June 14, 2016
According to a new survey from JLL of top international corporate occupiers and UK-based investors into their business attitudes to the EU referendum, 80 percent held the view that the UK will vote to remain in the EU. The survey claims that investors are less fearful of impact of Brexit on their long term property strategies than corporate occupiers and that the London office market is viewed as the property sector that would be most impacted by a vote to leave. The survey also revealed attitudes of corporates and investors to future property market decisions in the event of a Brexit. 60 percent of the investors surveyed felt that there would be no changes to their property strategy in the short or long term as a result of a leave vote. Only 30 percent expect reduced allocations in UK property. Of the corporate occupiers surveyed, almost half foresaw they would need to review their UK business space in both the short or long term.
A third believed it will reduce leasing activity in the short term and lead to reduced headcount in the longer term. Only around 1 in 5 think it will have no impact on strategy in the short term, a figure that falls to 13 percent in the longer term.
The London office market was seen as being by far the most likely to be affected due to the significance of the financial services market which would be most immediately vulnerable to Brexit. The most obvious issue is the potential withdrawal of ‘passporting’ rights allowing them to offer services throughout the EU from London.
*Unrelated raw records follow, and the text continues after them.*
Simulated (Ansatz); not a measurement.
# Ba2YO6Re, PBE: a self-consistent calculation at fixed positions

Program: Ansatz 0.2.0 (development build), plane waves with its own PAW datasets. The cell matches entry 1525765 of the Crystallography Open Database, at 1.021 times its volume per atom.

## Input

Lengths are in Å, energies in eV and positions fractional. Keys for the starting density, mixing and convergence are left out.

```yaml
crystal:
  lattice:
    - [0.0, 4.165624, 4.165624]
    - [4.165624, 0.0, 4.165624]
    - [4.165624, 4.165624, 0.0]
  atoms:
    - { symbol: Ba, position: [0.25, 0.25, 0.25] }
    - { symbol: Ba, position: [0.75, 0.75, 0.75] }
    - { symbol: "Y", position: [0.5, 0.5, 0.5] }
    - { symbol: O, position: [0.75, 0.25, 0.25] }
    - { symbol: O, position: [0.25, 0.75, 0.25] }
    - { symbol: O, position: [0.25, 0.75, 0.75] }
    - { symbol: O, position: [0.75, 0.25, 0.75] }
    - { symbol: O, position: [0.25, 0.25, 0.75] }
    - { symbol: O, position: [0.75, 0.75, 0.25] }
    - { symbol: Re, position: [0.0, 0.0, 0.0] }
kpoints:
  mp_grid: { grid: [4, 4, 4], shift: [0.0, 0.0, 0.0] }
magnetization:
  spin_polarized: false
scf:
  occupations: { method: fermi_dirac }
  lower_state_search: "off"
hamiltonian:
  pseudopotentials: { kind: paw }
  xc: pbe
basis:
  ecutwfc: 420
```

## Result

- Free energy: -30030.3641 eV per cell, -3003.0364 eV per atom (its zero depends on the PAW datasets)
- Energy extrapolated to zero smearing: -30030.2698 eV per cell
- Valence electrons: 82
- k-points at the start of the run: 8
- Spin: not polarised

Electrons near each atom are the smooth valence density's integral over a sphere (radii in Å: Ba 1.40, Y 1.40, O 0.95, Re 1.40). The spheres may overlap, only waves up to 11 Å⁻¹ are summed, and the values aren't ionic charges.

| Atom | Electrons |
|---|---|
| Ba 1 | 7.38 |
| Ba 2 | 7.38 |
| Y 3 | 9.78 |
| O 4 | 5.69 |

JLL predicts that if the UK does leave the EU, there is likely to be a slowdown in investment and leasing in the short term. However, London’s key attributes as a business location: talent base, language, the time zone advantages and the networks of businesses and institutions, would mean that it would remain a magnet for both occupiers and investors.
JLL UK CEO Chris Ireland commented: “While the medium and long term economic and property market implications of a Brexit can be exaggerated, there would be greater uncertainty in the property market, with a reduction in leasing and investment volumes in the short term. Staying in the EU will give us far more stability.”
“Investors are more optimistic than occupiers about the outlook if a Brexit were to occur probably because they are aware of the wider attractions that the UK property market has to global capital. There would however be a period of significant uncertainty.”